Confusion Matrix in ML
A Confusion Matrix is a performance measurement tool used for evaluating the accuracy of a classification model. It is especially useful for understanding how well our model performs on a multi-class or binary classification problem.
The matrix compares the predicted class labels with the actual class labels, helping us understand the types of errors our model is making. It is represented in the form of a square matrix, where:
- Rows represent the actual classes.
- Columns represent the predicted classes.
Structure of a Confusion Matrix For a binary classification problem, the confusion matrix looks like this:
Predicted Positive | Predicted Negative | |
---|---|---|
Actual Positive | True Positive (TP) | False Negative (FN) |
Actual Negative | False Positive (FP) | True Negative (TN) |
- True Positives (TP): The model correctly predicted the positive class.
- True Negatives (TN): The model correctly predicted the negative class.
- False Positives (FP): The model incorrectly predicted the positive class (also known as a Type I error).
- False Negatives (FN): The model incorrectly predicted the negative class (also known as a Type II error).

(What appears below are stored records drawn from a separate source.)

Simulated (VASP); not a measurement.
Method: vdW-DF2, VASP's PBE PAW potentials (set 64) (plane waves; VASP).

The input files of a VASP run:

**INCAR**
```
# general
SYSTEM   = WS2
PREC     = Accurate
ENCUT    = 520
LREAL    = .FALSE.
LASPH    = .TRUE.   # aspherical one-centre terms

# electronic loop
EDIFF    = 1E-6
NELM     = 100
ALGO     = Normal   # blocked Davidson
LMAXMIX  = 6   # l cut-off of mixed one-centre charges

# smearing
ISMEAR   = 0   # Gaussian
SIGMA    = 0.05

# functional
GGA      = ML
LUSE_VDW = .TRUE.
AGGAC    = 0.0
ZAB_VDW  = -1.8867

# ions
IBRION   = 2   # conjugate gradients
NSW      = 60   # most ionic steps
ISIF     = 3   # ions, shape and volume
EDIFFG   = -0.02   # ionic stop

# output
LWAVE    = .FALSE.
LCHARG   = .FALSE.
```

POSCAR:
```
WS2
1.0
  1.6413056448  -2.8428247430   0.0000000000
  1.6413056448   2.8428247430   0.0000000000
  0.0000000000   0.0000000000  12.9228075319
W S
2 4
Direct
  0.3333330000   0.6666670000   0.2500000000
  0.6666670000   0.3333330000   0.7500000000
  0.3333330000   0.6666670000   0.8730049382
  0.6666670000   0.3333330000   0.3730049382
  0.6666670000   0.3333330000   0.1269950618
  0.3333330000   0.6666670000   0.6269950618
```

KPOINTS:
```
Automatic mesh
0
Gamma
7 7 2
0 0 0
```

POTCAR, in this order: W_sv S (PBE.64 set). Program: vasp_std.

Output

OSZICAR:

Example of a Confusion Matrix Suppose we have a model predicting whether an email is spam (positive) or not spam (negative). Here's a sample confusion matrix:
Predicted Spam | Predicted Not Spam | |
---|---|---|
Actual Spam | 50 (TP) | 10 (FN) |
Actual Not Spam | 5 (FP) | 100 (TN) |
From this matrix:
- True Positives (TP): 50 emails correctly classified as spam.
- False Negatives (FN): 10 spam emails misclassified as not spam.
- False Positives (FP): 5 non-spam emails misclassified as spam.
- True Negatives (TN): 100 emails correctly classified as not spam.